Those versed in the art will readily appreciate that any type of partial product tree 220 and carry-save adders 238 may be used. Any number of partial product stages 224, 226, 228, 230, 232, 234, 236 may be used in any order. Any one of the partial product stages 224, 226, 228, 230, 232, 234, 236 may be designated as a first partial product stage or a second partial product stage.
Turning now to
In block 306, the masked first fraction 136 may be combined with other partial products 222 of the partial product tree 220. The combination results in the multiplication result 212. The combination may be a summation of the masked first fraction 136 with the partial products 222. It should be appreciated that the partial products 222 may be combined in any way or manner. The partial products 222 may have a value of zero. A value of zero may include having a binary value of zero, which may correspond to a predetermined voltage or logic value. In block 308, the multiplication result 212 is combined with the second fraction 116. It should be appreciated that any combination of partial products 222, multiplication results 212, first fractions 106, masked first fractions 136, or second fractions 116 may be a summation, multiplication, subtraction, or division. The partial products 222 may be set to zero by multiplying the first fraction 106 by the multiplier 208, which has a value of zero. Setting the partial products 222 to zero may include multiplying the first fraction 106 by zero by a multiplier 208 having a zero value. Zero may be a numerical value, an equivalent numerical value, a voltage value associated with the numerical value, or some other indication of a non-quantity. The comparison is a difference between the first exponent 104 and the second exponent 114.

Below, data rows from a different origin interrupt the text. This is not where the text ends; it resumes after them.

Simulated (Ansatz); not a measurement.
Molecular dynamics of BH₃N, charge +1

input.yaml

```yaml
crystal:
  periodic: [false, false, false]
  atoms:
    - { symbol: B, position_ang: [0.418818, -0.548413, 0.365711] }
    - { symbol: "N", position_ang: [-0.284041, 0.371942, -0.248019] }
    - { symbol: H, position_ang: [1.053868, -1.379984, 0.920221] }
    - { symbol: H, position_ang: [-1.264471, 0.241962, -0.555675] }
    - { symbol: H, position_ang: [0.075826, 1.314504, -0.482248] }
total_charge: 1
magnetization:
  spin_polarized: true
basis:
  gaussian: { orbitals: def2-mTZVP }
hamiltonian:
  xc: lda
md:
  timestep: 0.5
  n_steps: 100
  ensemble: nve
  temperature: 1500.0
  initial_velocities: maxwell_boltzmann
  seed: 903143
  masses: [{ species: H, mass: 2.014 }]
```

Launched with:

Embodiments described herein provide operations of a floating-point unit. Those versed in the art will readily appreciate that any arithmetic unit, floating-point or otherwise, may implement teachings described herein or portions thereof. Circuitry refers to any combination of logic, wires, fundamental components, transistors, diodes, latches, switches, flip-flops, half-adders, full-adders, carry-save adders, or other implements, that may be arranged to carry the intended output or disclosed operations.
Various embodiments of the invention are described herein with reference to the related drawings. Alternative embodiments of the invention can be devised without departing from the scope of this invention. Various connections and positional relationships (e.g., over, below, adjacent, etc.) are set forth between elements in the following description and in the drawings. These connections and/or positional relationships, unless specified otherwise, can be direct or indirect, and the present invention is not intended to be limiting in this respect. Accordingly, a coupling of entities can refer to either a direct or an indirect coupling, and a positional relationship between entities can be a direct or indirect positional relationship. Moreover, the various tasks and process steps described herein can be incorporated into a more comprehensive procedure or process having additional steps or functionality not described in detail herein.
In an exemplary embodiment, the methods described herein can be implemented with any or a combination of the following technologies, which are each well known in the art: a discreet logic circuit(s) having logic gates for implementing logic functions upon data signals, an application specific integrated circuit (ASIC) having appropriate combinational logic gates, a programmable gate array(s) (PGA), a field programmable gate array (FPGA), etc.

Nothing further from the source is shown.